The only dispute concerns the construction of the following "other insurance" clause which is contained in both policies: "Other insurance: The insurance afforded by this policy is primary insurance, except when stated to apply in excess of or contingent upon the absence of other insurance. When this insurance is primary and the insured has other insurance which is stated to be applicable to the loss on an excess or contingent basis, the amount of the [company's liability under this policy shall not be reduced by the existence of such other insurance.
"When both this insurance and other insurance apply to the loss on the same basis, whether primary, excess or contingent, the [c]ompany shall not be liable under this policy for a greater proportion of the loss than that stated in the applicable contribution provision below:
"(a) Contribution by Equal Shares. If all of such other valid and collectible insurance provides for contribution by equal shares, the [c]ompany shall not be liable for a greater proportion of such loss than would be payable if each insurer contributes an equal share until the share of each insurer equals the lowest applicable limit of liability under any one policy or the full amount of the loss is paid, and with respect to any amount of loss not so paid the remaining insurers then continue to contribute equal shares of the remaining amount of the loss until each such insurer has paid its limit in full or the full amount of the loss is paid.
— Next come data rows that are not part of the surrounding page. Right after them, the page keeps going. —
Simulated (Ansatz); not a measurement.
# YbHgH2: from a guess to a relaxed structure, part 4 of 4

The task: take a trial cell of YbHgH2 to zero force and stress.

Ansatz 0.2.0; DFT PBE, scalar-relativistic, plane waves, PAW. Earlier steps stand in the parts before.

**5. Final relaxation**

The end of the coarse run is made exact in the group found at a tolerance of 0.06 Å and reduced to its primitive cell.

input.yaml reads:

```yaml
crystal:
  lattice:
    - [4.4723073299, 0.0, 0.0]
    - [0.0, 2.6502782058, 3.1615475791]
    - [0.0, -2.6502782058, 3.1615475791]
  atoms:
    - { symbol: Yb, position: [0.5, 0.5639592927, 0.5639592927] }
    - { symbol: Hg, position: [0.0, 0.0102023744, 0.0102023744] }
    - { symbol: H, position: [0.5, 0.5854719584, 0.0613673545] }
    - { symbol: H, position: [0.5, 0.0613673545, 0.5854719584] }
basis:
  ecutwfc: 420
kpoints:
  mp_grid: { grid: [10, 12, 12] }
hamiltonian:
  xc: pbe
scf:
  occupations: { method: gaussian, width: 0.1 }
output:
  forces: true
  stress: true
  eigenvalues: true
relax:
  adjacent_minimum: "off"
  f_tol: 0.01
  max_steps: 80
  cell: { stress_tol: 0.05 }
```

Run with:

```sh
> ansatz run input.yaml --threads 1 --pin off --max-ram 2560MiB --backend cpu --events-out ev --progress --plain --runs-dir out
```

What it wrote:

"(b) Contribution by Limits. If any of such other insurance does not provide for contribution by equal shares, the [c]ompany shall not be liable for a greater proportion of such loss than the applicable limit of liability under this policy for such loss bears to the total applicable limit of liability of all valid and collectible insurance against such loss."
Holyoke contended that the other insurance clause in its policy must be construed so that its liability is determined on a pro rata basis by policy limits under subparagraph (b). Cherokee, however, asserted that both companies should be liable for contributions by equal shares under subparagraph (a). The trial court construed the policies and ruled that the terms of the identical clauses required the companies to contribute by equal shares under subparagraph (a). Holyoke appeals from that judgment and assigns as error the trial court's construction of the policy. Held:
Holyoke argues that the only proper legal construction of the policy is a pro rata contribution by policy limits under subparagraph (b). It contends that close reading of the policy language reveals that Hol-yoke intended to provide for contribution by equal shares only if the other insurer, or insurers, provided comparable coverage. According to Holyoke, as Cherokee did not provide comparable and supporting language, we are compelled to find that pro rata contribution by policy limits is required. Holyoke, however, does not indicate where in its policy this intention is reflected, does not indicate what comparable coverage is lacking, and does not designate what comparable and supporting language is missing in the Cherokee policy. We have closely read the policy as Holyoke suggested, and do not find that the policy language supports the construction Holyoke proposes.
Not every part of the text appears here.